KALMATRON® KF-αβγ RADIATION SHIELDING MATERIAL
■ DESCRIPTION of KF-αβγ
KF-αβγ is a radioactive shielding material for attenuation of radiation and liquid permeability.
This is non-organic cementitious gray powder without odor, dry bulk density of 2,200 Kg/m3. After mixing with water it becomes like plastic dough with wet density of 3,500 Kg/m3. The density after drying is about 2,450 Kg/m2.
- After 4 to 6 hours it works also as a waterproofer. Works as a radioactive protection immediately after
application even in a powder form.
- Any paint is applicable on the surface of a KF-αβγ layer.
- The durability of KF-αβγ layer depends on the thickness of layer and outside conditions.
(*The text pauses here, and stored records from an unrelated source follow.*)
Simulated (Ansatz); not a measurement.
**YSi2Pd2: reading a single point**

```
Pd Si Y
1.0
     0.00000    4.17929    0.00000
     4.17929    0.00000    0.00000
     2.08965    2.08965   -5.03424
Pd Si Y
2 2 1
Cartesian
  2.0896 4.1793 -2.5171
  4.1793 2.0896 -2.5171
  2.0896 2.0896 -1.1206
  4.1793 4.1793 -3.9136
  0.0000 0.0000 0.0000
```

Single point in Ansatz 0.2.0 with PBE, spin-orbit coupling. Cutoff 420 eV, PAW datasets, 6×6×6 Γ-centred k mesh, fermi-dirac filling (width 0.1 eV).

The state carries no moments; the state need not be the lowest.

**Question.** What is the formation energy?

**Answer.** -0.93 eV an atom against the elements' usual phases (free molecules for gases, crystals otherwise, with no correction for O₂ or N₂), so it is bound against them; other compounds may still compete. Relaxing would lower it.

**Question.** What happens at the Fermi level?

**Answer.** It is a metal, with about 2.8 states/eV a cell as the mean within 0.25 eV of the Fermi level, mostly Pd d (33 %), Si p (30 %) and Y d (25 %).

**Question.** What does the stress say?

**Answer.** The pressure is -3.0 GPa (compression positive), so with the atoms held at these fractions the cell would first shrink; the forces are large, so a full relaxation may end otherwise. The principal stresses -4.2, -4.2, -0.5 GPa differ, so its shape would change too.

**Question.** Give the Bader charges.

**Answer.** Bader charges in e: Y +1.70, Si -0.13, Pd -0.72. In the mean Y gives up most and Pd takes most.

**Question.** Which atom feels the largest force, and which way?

- The best conditions for KF-αβγ are wet surface and humid air. By cementitious nature, the durability of KF-αβγ in dry and normal conditions is equal to durability of high dense concrete.
- Shielding layer is easy reparable and replaceable in a case of casual damages.
- We are able to produce various compositions of KF-αβγ and technologies of applications for the different
levels of radioactive protection.
■ USES of KF-αβγ:
KF-αβγ is applicable as a coating on any structure by plaster technology or admixture into concrete mix or strewing directly on a source of radiation. Application is also recommended by injections into concrete, soil, masonry and reinforced concrete structures. The fields of application are nuclear plants, storage of nuclear wastes, isolation of civil buildings, roads, tunnels, bridges and injections into mines, sinkholes, tunnels, pipes, tubes, deactivation of dusts, fly ash, etc.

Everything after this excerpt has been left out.